I kept walking, maybe ten feet, and I turned around once more. I looked Steve Jobs in the eye and said, with pure and unadulterated sincerity, “Thank you.”
The keynote auditorium was dark, barely lit, and empty. No guards at the door, nobody milling about inside. I’d walked right in (to this day I don’t remember how I got into Javitz Center so early, but the doors were unlocked and nobody was around to guard them), picked out a seat directly behind the VIP rows, and sat in the dimness reading the Macworld Expo brochure, deciding what to do that day.
I wasn’t paying attention, so when somebody tapped me on the shoulder from behind, I jumped. And when I looked up, there he was. He smiled, kindly, introduced himself, asked me my name, and asked me, as if he was actually giving me the choice, “Would you mind stepping out for a while? We need to run through the keynote before people start arriving.”
I didn’t know what to say. I nodded, collected my bag and belongings, and stood up. “Sure,” I told him, and started to walk back down the dark aisle toward the exit.
“Please don’t tell anyone about this,” he said, again smiling broadly, “or we’ll have people trying to sneak in early all the time.”
I kept walking, maybe ten feet, and I turned around once more. I looked Steve Jobs in the eye and said, with pure and unadulterated sincerity, “Thank you.”
Yesterday, I lost one of my heroes.
When I was young – I had a hard time figuring out who my heroes were. I wouldn’t let them off for being human. My heroes needed to live superhuman lives and show off no faults. I wouldn’t let them be alcoholics, or drug users or criminals, even if the crazy life they led helped them create with such amazing honesty.
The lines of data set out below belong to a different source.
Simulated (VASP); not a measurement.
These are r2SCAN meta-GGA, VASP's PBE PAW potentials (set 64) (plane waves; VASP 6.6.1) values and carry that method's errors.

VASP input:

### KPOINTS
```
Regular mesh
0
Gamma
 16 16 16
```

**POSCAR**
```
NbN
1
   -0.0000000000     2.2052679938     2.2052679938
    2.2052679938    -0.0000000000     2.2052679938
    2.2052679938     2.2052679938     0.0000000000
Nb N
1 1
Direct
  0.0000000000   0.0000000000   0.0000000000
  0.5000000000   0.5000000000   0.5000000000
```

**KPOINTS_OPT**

And until yesterday, had someone asked me, “Who are your heroes?”, well – I still would’ve fumbled looking for an answer. But as I learned of Steve Job’s death via Twitter – I didn’t believe the news at first – as my timeline and most of my immediate world filled with memories and gratitude for him, it crystallized for me. My heroes are those whose actions inspire me not to become like them, but to become even more awesomely myself – whose life encourages me to dig deeper for what I can offer, what I can give, what I can do, and not out of ego or pride, but out of pure expression of this being I call me.
Steve Jobs – encouraging us to Think Different, speaking to the crazy ones among us, and yes, I’ve always felt like I see the world a little askew, told me it was not only okay to be a little crazy, to think we could change world, but he also told me – and he showed me – that it’s possible.
Undoubtedly Apple is a confederation of geniuses, of dreamers and of people who don’t settle for anything less than profound, but it is a place created, formed, shaped by his vision, and he brought together the best he could find to make technology beautiful and human. To make people the most important technology.
So many of my potential heroes, too, were artists, and so I gave them the rough treatment. It wasn’t enough for me for an artist to create powerful art; their life needed to be art as well, and without blemish.
But none of us is perfect. None of us is without blemish. There will be people who talk about dark sides of any hero, Steve Jobs included. So now I’ve redefined what an artist is – to me: An artist imagines, and is driven by that imagination to create no matter what the world says, and an artist’s creation inspires our imagination.
Yesterday, the world lost a profound artist, someone who touched almost every aspect of modern life for a vast portion of the world, and I lost a hero. But I also gained one.
Goodbye, Steve. Thank you so, so much.
I’d seen him in person once more (outside of keynotes and random glimpses of him milling about the show floor) at a Macworld. He’d arrived at the front entrance with a small entourage in tow, without his badge. The security guard stopped him and told him nobody would be admitted without a show badge.
We who congregated around the scene could tell he was upset about it, but he quietly told the guard his name, and that he was the CEO of Apple. The guard had none of it and stood firm. Steve – in his black turtleneck and blue jeans, asked a few members of his entourage to vouch for him, but the security guard just radioed his supervisor.
And in a few minutes, out walked a supervisor, who again repeated the policy. Steve – already standing up straight and tall, looked the supervisor in the eye and spoke – clearly enough for the gathered crowd to hear:
“Do you know who I am? I’m Steven Fucking Jobs!”
And with that, Steven Fucking Jobs walked past the guards and into Javitz Center just like he owned the place.